The toilets here have a lower water level and more of a slope down from the lip into the bowels of the bowl. Sometimes the geometry is off by a bit, sometimes things don’t line up quite perfectly. With practice, probably, my technique could improve to alleviate the problem, but, as it stands, to put it bluntly: shit sticks to the the side of the toilet bowl.
Shit sticks to the side of the toilet bowl and even after two or three flushes I can still sometimes see traces of this stuff which my upbringing never led me to think of as especially adhesive. When the remainder seems more than usually stubborn and voluminous, I may break out the toilet brush and solve the problem with brute mechanics. For the most part, though, I walk away after three or four good faith flushing efforts.

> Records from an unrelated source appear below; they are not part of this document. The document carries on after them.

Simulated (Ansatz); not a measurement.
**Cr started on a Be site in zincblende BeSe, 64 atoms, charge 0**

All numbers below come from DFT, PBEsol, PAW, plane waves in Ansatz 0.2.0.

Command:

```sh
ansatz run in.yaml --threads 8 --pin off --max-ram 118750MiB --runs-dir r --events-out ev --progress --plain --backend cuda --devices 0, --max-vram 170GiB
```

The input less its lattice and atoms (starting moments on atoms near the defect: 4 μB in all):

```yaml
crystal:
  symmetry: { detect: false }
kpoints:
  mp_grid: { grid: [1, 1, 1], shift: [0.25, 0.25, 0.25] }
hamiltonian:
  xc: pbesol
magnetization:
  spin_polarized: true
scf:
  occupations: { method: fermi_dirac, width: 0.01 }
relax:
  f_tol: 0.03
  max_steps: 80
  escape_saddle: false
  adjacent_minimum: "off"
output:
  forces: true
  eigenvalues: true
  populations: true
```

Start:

I walk away because I’ll know I’ll be back later with less important business, and during my less important business I’ll see the traces and I’ll idly direct my less important business at the traces, and, more often than not, twenty or thirty seconds of concentration and aim will take care of the remainders altogether. I can just direct the stream at them and blast them off, later.
Imagine, though if someone walked in and saw it and asked you why in God’s name you had left that there? Asked you, point blank, whether you thought it was ok to leave streaks of shit clinging to the slope of the toilet? Asked you whether that, in your opinion, was civilized behavior? What could I say? Could I really look them in the eye and say “I know, I know, but I was going to piss all that shit off later”? I’m not sure I could.